Merrick Garland: "To the Right of Scalia on Criminal Justice"
"If 'right of Scalia' is what a Democratic nominee looks like, maybe we'll get better from President Trump."
Give Barack Obama credit for throwing a real knuckle ball to the GOP Senate by nominating Merrick Garland to the Supreme Court. As Damon Root has noted, Garland is not a wide-eyed, slanted-left progressive by any measure. Indeed, the chief judge of the U.S. Court of Appeals for the District of Columbia Circuit voted in favor of expansive Bush adminstration policies during the war on terror.
And, according to prominent legal blogger Tom Goldstein, Garland is "to the right of Scalia on criminal justice." So get ready for Senate Republicans to even talk to, much less confirm a guy who is worse on criminal justice than the man he might replace.

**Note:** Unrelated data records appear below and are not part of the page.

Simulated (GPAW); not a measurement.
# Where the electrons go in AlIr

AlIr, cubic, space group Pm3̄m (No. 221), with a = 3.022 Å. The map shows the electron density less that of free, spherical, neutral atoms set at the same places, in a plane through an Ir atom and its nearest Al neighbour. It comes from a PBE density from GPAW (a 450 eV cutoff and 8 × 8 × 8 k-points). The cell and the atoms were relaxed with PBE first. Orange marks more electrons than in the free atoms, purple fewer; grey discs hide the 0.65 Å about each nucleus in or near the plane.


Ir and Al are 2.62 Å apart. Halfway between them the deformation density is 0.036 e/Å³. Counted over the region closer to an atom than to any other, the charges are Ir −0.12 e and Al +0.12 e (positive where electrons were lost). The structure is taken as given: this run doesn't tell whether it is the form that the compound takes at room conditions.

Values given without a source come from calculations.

Grits for Breakfast, a Texas-based blog that tracks criminal justice reform issues, helpfully explains why criminal justice reform is always getting shelved in favor of other issues with more immediate partisan appeal:
With this nomination, the president bypassed the chance to show key voting blocks that Democrats care about more than "keep[ing] on catching people and putting them back in jail." Bad SCOTUS decisions are an important part of the reason America's bloated justice system has expanded to such massive proportions, with extraordinary deference routinely given across party lines to government authority at the expense of civil rights and individual liberties. After this nomination, its hard not to see all the president's touring and talking as little more than an election-year campaign ploy.
And yes, I know there are many other issues out there—like abortion and voting rights—driving this nomination. But advocates on those topics throw criminal-justice reformers under the bus all the time without a second thought. That's a big reason why things have gotten so bad: There are reformers on both sides of the aisle, but both parties consider justice reform among their lowest priorities. So, over the years, Grits has reached the point where I prioritize my issues over theirs, because otherwise, who will? Clearly not Barack Obama.
If "right of Scalia" is what a Democratic nominee looks like, maybe we'll get better from President Trump.
Sadly, of course, if Hillary Clinton becomes president and Scalia's vacancy is still open (and Republicans have pledged not to move on any nomination until after the election), the odds are high that her nominee could be still-farther right than Scalia on criminal justice. Not only was Scalia "a great jurist for criminal defendants" (making him hard to replace on that score), Clinton is a career supporter of over-incarceration and her recent turn against all that is missing any specific remedies for the very policies she once supported.